First, it was Kathy Griffin's brutal depiction of herself holding a bloody severed head of President Donald Trump; now New York's Shakespeare in the Park is casting Trump as Julius Caesar and depicting his assassination onstage.
Laura Sheaffer, national sales manager at Salem Radio Network, described the performance on "The Joe Piscopo Show," saying she found the performance disrespectful, regardless of one's feelings toward the president, and said it was not the sort of thing that would have flown if previous White House residents had been the target.
Sheaffer said she attends at least one performance of Shakespeare in the Park every summer and got in line to get free tickets to the first performance May 23. She said she had no inkling the play would not be a straight performance of Shakespeare's classic, but noticed when she arrived the scene looked very "American" with pictures of Abraham Lincoln and others and the backdrop looked like modern-day New York City.
She could tell the play would have a modern take even before the actor playing Caesar appeared "dressed in a business suit, with a royal blue tie, hanging a couple inches below the belt line, with reddish-blonde hair — just like Trump," she told Mediaite.
The script was kept unaltered, but the Trump take was "blatantly obvious," she said, noting Caesar's wife Calpurnia spoke with a Slavic accent, just like first lady Melania Trump.
In the scene where members of the Roman Senate stab Caesar to death, "blood was spewing everywhere out of his body," Sheaffer said. "To be honest, I thought it was shocking and distasteful."

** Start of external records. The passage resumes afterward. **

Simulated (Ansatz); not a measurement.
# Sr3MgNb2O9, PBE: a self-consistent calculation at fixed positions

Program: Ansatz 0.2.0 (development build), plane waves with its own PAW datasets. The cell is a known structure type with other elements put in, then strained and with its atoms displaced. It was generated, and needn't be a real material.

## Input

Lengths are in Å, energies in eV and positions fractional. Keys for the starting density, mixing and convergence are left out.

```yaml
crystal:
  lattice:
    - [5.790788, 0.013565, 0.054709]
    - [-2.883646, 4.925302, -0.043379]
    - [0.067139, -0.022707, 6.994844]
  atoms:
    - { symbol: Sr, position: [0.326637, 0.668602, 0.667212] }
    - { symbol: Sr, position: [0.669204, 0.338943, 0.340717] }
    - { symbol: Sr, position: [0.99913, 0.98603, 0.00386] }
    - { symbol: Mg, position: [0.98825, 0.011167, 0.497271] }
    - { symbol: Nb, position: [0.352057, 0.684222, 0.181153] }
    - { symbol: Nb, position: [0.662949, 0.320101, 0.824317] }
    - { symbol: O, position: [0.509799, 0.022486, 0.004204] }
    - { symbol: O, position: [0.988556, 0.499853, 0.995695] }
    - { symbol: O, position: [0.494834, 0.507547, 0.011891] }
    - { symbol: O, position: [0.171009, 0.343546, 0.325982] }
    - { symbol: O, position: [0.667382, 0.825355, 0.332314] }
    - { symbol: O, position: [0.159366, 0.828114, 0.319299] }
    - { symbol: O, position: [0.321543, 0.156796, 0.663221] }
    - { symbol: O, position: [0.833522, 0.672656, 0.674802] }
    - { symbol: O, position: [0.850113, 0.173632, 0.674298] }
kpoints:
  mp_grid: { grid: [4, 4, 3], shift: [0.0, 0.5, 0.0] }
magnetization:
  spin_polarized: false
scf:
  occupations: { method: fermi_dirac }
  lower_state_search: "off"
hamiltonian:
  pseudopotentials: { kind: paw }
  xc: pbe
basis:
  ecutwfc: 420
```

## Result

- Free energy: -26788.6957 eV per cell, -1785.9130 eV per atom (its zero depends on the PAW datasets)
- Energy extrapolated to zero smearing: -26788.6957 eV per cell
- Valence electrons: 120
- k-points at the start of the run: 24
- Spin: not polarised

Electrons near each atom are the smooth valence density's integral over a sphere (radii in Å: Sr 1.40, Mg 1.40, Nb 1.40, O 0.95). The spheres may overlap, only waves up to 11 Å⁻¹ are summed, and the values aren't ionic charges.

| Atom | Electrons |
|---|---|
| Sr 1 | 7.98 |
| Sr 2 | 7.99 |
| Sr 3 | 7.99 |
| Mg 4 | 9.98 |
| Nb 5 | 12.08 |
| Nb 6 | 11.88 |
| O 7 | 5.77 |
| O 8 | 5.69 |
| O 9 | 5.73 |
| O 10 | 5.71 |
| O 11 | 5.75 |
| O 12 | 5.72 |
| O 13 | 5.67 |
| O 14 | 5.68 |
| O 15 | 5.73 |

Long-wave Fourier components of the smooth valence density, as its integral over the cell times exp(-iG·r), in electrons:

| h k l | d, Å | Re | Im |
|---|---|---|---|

Even before the gory murder scene, Caesar steps out of a bathtub naked. Sheaffer said she was aware there would be nudity in the play, but found it disrespectful it was the president of the United States who was depicted naked.
But she said she felt in the minority, telling Piscopo most in the New York crowd "accepted it."
When Marc Anthony celebrates Brutus' bravery in taking part in the killing, "The message it sent was that if you don't support the president, it's OK to assassinate him," she said.
"I don't love President Trump, but he's the president," Sheaffer said. "You can't assassinate him on a stage."
Playbill reported the play officially opens June 12 and runs through June 18 at the Delacorte Theater in Central Park. It is directed by Oskar Eustis, and stars include John Douglas Thompson and Corey Stoll of "House of Cards."